Wed, 03/19/2014 - 11:44am
Sam Wilkinson, IHS research manager for Energy Storage

The introduction of subsidies for consumers and businesses installing energy storage in Japan and Germany is forecast to spark a drive to install the systems and help drive down costs just as they did for the solar PV industry over the past decade.

The recent introduction of a subsidy in Japan will help drive nearly 100 MW of energy storage to be installed in Japan in 2014. Japan’s share of the total global grid-connected storage market – including all interconnection locations - will reach 12 percent in 2014 whilst Germany which last year initiative a PV energy storage subsidy will claim a 11 percent share of that market this year. Just as these two countries fuelled the dramatic growth of the solar PV industry throughout the past decade by introducing feed-in tariffs and subsidies to help lower the cost of solar PV and create a roadmap to continued cost reduction, we expect a similar path to occur for energy storage.

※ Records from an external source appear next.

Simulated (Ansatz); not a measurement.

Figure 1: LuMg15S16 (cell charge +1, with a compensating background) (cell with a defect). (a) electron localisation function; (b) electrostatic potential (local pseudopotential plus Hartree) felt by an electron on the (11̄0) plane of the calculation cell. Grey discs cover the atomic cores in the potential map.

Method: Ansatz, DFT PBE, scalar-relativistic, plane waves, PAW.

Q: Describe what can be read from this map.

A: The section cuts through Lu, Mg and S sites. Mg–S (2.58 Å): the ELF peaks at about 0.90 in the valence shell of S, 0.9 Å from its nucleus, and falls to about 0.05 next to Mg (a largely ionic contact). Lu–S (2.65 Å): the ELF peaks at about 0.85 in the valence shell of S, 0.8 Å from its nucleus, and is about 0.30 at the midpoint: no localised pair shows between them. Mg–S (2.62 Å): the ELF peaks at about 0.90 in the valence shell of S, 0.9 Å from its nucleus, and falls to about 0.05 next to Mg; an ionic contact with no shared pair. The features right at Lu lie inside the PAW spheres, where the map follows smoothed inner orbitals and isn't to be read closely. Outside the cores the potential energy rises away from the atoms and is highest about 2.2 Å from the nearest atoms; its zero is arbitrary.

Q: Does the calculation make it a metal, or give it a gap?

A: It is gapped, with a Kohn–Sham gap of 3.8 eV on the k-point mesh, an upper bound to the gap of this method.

IHS expects that the ¥10 billion (~$98M) budget set asides by Japan’s Ministry of Economy, Trade and Industry will be sufficient to subsidize approximately 60 MW of behind the meter energy storage installations.

The PV subsidies pioneered by Japan and Germany have subsequently been used as a template in dozens of other countries which has led to dramatic growth and massive cost reduction, allowing PV to compete with traditional sourced, unsubsidized in many markets. We predict a similar story for energy storage and expect other countries will follow suit in the coming years, introducing storage as they see the benefits that it can bring to ageing grid infrastructure with increasing penetration levels of renewable sources. As such we expect 6 GW of storage to be installed in 2017, with 1.5 GW of this being co-located with utility-scale renewable sources and over 2 GW in behind-the-meter systems, many of which will also include PV systems. At the same time, and driven by these and other subsidies, we expect the price of energy storage systems to fall by nearly 30 percent by 2017, allowing them to become economically viable solutions in several markets and applications.